-
Type: Bug
-
Resolution: Done
-
Priority: Major - P3
-
Affects Version/s: None
-
Component/s: manual
-
Labels:None
The "Match Phrases" section in tutorial/search-for-text.txt could use clarification, specifically to indicate that the compound OR query includes individual terms from phrases (i.e. to clarify that "foo bar \"baz\"" is not a search for ((foo OR bar) AND ("baz")).
Original description below (see linked mailing list discussion in comments):
—
according to the docs at http://docs.mongodb.org/manual/single/index.html#document-tutorial/enable-text-search
searching for
"corto largo \"and tomorrow\""
should perform something like
(corto OR largo OR tomorrow) AND ("and tomorrow")

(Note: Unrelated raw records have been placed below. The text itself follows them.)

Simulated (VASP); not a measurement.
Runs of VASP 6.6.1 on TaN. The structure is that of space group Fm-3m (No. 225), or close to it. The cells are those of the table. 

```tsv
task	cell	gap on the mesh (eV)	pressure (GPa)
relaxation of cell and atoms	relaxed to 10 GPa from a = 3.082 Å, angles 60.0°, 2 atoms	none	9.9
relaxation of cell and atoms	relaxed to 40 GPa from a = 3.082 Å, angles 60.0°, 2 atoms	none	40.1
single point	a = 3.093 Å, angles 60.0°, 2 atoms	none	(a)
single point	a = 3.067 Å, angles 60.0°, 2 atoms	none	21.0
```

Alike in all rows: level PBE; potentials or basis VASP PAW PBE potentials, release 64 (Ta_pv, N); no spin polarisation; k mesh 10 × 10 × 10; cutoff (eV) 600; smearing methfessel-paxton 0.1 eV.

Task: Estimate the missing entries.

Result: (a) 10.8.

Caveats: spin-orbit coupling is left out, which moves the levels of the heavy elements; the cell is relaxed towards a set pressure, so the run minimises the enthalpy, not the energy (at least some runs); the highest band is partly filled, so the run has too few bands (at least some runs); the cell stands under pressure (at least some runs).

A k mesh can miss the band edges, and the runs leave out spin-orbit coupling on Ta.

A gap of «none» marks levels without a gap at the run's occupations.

but it does not. for example, my corpus has ONE document with the word 'dog' in it
> db.search_indices.runCommand( 'text', { search: 'dog', limit: 42} ) { "queryDebugString" : "dog||||||", "language" : "english", "results" : [ { "score" : 0.75, "obj" : { "_id" : ObjectId("51bb42dfaf481c7aa4001b3d"), "context_type" : "B", "context_id" : ObjectId("51bb42dfaf481c7aa4001b3c"), "title" : "search_model_b", "keywords" : [ null ], "fulltext" : "dog search_model_b" } } ], "stats" : { "nscanned" : 1, "nscannedObjects" : 0, "n" : 1, "nfound" : 1, "timeMicros" : 73 }, "ok" : 1 }
however, if i expand the search by including another term, and keep the phrase, we can see that a logical OR occurs - not and AND
> db.search_indices.runCommand( 'text', { search: 'dog "search_model_a"', limit: 1} ) { "queryDebugString" : "dog|search_model_a||||search_model_a||", "language" : "english", "results" : [ { "score" : 110.75000000000001, "obj" : { "_id" : ObjectId("51bb42dfaf481c7aa4001b3b"), "context_type" : "A", "context_id" : ObjectId("51bb42dfaf481c7aa4001b3a"), "title" : "search_model_a", "keywords" : [ null ], "fulltext" : "cat search_model_a" } } ], "stats" : { "nscanned" : 12, "nscannedObjects" : 0, "n" : 1, "nfound" : 1, "timeMicros" : 104 }, "ok" : 1 }
notice the result was returned not because
'dog AND search_model_a'
but because
'dog OR search_model_a'
using ONLY phrases has the expected results
> db.search_indices.runCommand( 'text', { search: '"dog" "search_model_a"', limit: 1} ) { "queryDebugString" : "dog|search_model_a||||dog|search_model_a||", "language" : "english", "results" : [ ], "stats" : { "nscanned" : 12, "nscannedObjects" : 0, "n" : 0, "nfound" : 0, "timeMicros" : 133 }, "ok" : 1 } > db.search_indices.runCommand( 'text', { search: '"dog" "search_model_b"', limit: 1} ) { "queryDebugString" : "dog|search_model_b||||dog|search_model_b||", "language" : "english", "results" : [ { "score" : 112.50000000000003, "obj" : { "_id" : ObjectId("51bb42dfaf481c7aa4001b3d"), "context_type" : "B", "context_id" : ObjectId("51bb42dfaf481c7aa4001b3c"), "title" : "search_model_b", "keywords" : [ null ], "fulltext" : "dog search_model_b" } } ], "stats" : { "nscanned" : 12, "nscannedObjects" : 0, "n" : 1, "nfound" : 1, "timeMicros" : 109 }, "ok" : 1 }
BUG in the docs? or in the code?